Grando 8 Discussion

Chapter 8.1 Exercise 3

Write a program to toss a coin 10,000 times. Let \({S}_{n}\) be the number of heads in the first n tosses. Have your program print out, after every 1000 tosses,\({S}_{n} - \frac{n}{2}\). On the basis of this simulation, is it correct to say that you can expect heads about half of the time when you toss a coin a large number of times?

Answer:

suppressWarnings(suppressMessages(library(dplyr)))
suppressWarnings(suppressMessages(library(tidyr)))
library(ggplot2)
# In this exercise, heads = 1
flip_coin <- function(flips, bin_size) {
    x = list()
    for (i in 1:bin_size) {
        x[i] <- sum(ifelse(runif(flips, 0, 1) > 0.5, 1, 0))
    }
    df <- data.frame(Heads = unlist(x), Flips = c(rep(flips, 
        bin_size))) %>% mutate(TotalHeads = cumsum(Heads), TotalFlips = cumsum(Flips)) %>% 
        select(TotalHeads, TotalFlips) %>% mutate(Difference = TotalHeads - 
        TotalFlips/2)
}

flip_df <- flip_coin(1000, 10)
ggplot(flip_df, aes(x = TotalFlips, y = Difference)) + geom_line()

Here we see that the difference of \({S}_{n} - \frac{n}{2}\) does not trend towards zero, it simply oscialtes around that value. In fact, the maximum deviation from zero gets bigger as more samples are taken.

flip_df <- flip_coin(10000, 10000)
ggplot(flip_df, aes(x = TotalFlips, y = Difference)) + geom_line()
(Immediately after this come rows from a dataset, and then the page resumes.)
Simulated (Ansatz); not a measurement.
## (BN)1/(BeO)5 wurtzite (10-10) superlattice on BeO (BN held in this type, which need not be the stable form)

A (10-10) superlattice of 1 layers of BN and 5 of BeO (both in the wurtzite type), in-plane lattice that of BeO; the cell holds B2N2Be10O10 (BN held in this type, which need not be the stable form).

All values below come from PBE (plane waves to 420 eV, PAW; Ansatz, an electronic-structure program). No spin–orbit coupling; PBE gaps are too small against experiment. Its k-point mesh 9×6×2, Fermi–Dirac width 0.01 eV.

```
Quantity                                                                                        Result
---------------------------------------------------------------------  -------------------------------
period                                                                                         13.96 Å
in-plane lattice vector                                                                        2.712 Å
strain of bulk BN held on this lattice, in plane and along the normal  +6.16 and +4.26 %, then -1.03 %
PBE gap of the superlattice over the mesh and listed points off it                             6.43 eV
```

Having said that, when you compare the difference to the number of tosses, the ratio of the discrepancy decreases over time. Therefore, it is expected that the we would get heads half of the time.

flip_df <- flip_coin(10000, 10000)
ggplot(flip_df, aes(x = TotalFlips, y = Difference/TotalFlips)) + 
    geom_line()